The circuit of Figure 16 comprises a programmable digital delay timer 132 connected to a source of operating power +V and ground via power terminals Vss and Vdd, respectively. The digital delay timer 132 generates variable delay time ranging from a few milliseconds to the order of minutes as a result of selectively opening or closing successive switches in an 8 position DIP switch 134. Specifically, the delay is programmed by five binary inputs LSB, +1, +2, +3 and MSB which are connected to respective switches of DIP switch 134. Each of the opposite terminals of the respective eight switches are connected together and to the output OUT terminal of timer 132 via resistor 136 as well as to the oscillator input OSC of timer 132 via resistor 138. The frequency of an in internal oscillator of timer 132 is set by the combination of resistor 138 and capacitors 140 and 142 which, according to the preferred embodiment, comprise the following respective values: 47K ohms and 1 microfarad each.
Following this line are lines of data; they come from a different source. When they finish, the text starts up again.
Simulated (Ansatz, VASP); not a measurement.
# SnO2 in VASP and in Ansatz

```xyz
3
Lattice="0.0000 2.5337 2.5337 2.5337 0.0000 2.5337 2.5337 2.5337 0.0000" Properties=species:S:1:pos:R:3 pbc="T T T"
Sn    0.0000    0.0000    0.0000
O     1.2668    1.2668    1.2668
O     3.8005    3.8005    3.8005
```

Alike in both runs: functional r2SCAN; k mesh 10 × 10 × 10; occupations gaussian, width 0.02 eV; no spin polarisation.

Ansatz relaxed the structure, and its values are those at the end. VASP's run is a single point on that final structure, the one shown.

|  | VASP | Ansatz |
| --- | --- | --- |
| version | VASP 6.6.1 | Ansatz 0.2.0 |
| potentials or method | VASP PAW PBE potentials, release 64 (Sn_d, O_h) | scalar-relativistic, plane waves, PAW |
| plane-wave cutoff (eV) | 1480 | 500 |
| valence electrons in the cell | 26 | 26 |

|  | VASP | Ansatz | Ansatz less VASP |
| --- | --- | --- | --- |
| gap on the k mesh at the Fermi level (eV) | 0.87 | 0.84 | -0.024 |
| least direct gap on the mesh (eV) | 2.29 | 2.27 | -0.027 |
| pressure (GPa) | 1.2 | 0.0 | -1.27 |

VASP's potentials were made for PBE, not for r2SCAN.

Inputs A and B define the mode of operation for the timer 132. In the embodiment shown in Figure 16, the timer operates in a dual delay mode where the aforementioned binary input signals control the delay of turning on and off the signal output from the OUT terminal responsive to a negative transition on the trigger input TR.

According to a successful prototype for the circuit of Figure 16, an LS 7210 programmable digital timer was utilized.

The output signal from timer 132 is applied to a clock input CL of a decade counter/divider 144 which operates in a well known manner. According to the successful prototype, a CMOS 4017 inegrated circuit was utilized.

According to the configuration shown in Figure 16, respective counter outputs Q0-Q4 are successively pulsed for triggering successive pairs of the light sources L1-L12 (only light sources L6 and L12 being shown for convenience) .

For example, a trigger signal Tl appearing on the Q0 output of counter/divider 144 operates as a gate signal for enabling a TRIAC 146 which is connected via a fuse 148 to an AC power supply and the parallel connected light sources L6 and L12, thereby causing the light sources to illuminate. The parallel connected light sources are also connected to ground via a preferably 100K ohm resistor 150.

Upon receipt of the next output pulse from timer 132, counter/divider 144 enables the Ql output, thereby providing a further trigger signal (T2) for enabling,the next pair of oppositely disposed light sources (e.g. LI and L7) via an associated TRAIC. The Q6 output of counter/divider 144 is connected to a reset input RST such that the counting sequence recycles after all 12 light sources have been illuminated in respective pairs.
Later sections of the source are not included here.